To understand how the total mass is calculated, think about it as simply gathering all the weights you have at different points. Imagine you have two objects with specific masses placed on a straight line (the x-axis). When you add these weights together, you get the total mass of the system. In our exercise, we have:

• Mass at point 1: \( m_1 = 2 \)
• Mass at point 2: \( m_2 = 4 \)

To find the total mass \( M \), you just add these values:\[ M = m_1 + m_2 = 2 + 4 = 6. \]So, the total mass here is 6. The concept is really just about adding up all the individual masses to get one big number that represents the whole system.
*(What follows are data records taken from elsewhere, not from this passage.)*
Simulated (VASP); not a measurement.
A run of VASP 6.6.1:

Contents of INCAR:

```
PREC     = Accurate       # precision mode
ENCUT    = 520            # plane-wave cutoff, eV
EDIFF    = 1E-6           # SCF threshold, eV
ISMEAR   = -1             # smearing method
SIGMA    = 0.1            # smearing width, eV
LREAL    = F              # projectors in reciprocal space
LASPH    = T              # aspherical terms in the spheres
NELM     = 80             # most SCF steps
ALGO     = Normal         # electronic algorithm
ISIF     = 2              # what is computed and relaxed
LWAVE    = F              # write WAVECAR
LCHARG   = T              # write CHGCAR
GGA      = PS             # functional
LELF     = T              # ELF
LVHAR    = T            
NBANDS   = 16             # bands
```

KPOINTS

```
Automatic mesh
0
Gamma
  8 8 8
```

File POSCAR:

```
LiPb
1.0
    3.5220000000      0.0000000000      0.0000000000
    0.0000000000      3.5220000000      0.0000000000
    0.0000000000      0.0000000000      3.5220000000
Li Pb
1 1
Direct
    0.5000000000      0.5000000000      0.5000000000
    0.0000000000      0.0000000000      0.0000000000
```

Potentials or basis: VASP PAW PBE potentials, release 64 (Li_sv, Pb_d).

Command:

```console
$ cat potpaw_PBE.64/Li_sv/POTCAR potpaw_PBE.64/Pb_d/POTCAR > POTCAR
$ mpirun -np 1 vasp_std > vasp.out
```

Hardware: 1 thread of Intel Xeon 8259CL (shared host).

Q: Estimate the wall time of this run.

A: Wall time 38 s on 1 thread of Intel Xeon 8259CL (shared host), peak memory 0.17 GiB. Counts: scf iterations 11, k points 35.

The moment around a point tells us about the distribution of mass relative to that point. It's like asking how much influence each mass exerts based on its distance from a point, typically the origin. To find the moment \( M_y \), you multiply each mass by its distance from your reference point (which is the origin, \( x=0 \) in this instance).

• For the first mass: \( m_1 \cdot x_1 = 2 \cdot 1 = 2 \)
• For the second mass: \( m_2 \cdot x_2 = 4 \cdot 2 = 8 \)

Add these products together to get the total moment:\[ M_y = 2 + 8 = 10. \]This tells us the combined effect of all the masses as if trying to rotate the system about the reference point. Moments give a sense of the "twist" or "turning" effect caused by the weights around their position.

The center of mass allows us to determine where the system balances perfectly, assuming it could pivot without friction. It's similar to finding the 'average' position of all the mass. You compute it by dividing the total moment by the total mass.To illustrate using our earlier work:

• We have the total moment \( M_y = 10 \)
• We have the total mass \( M = 6 \)

The formula to find the center of mass \( \bar{x} \) is:\[ \bar{x} = \frac{M_y}{M} = \frac{10}{6} = \frac{5}{3}. \]Thus, the center of mass \( \bar{x} \) is located at \( \frac{5}{3} \). This spot is where the system would perfectly balance on a fulcrum, much like balancing a seesaw.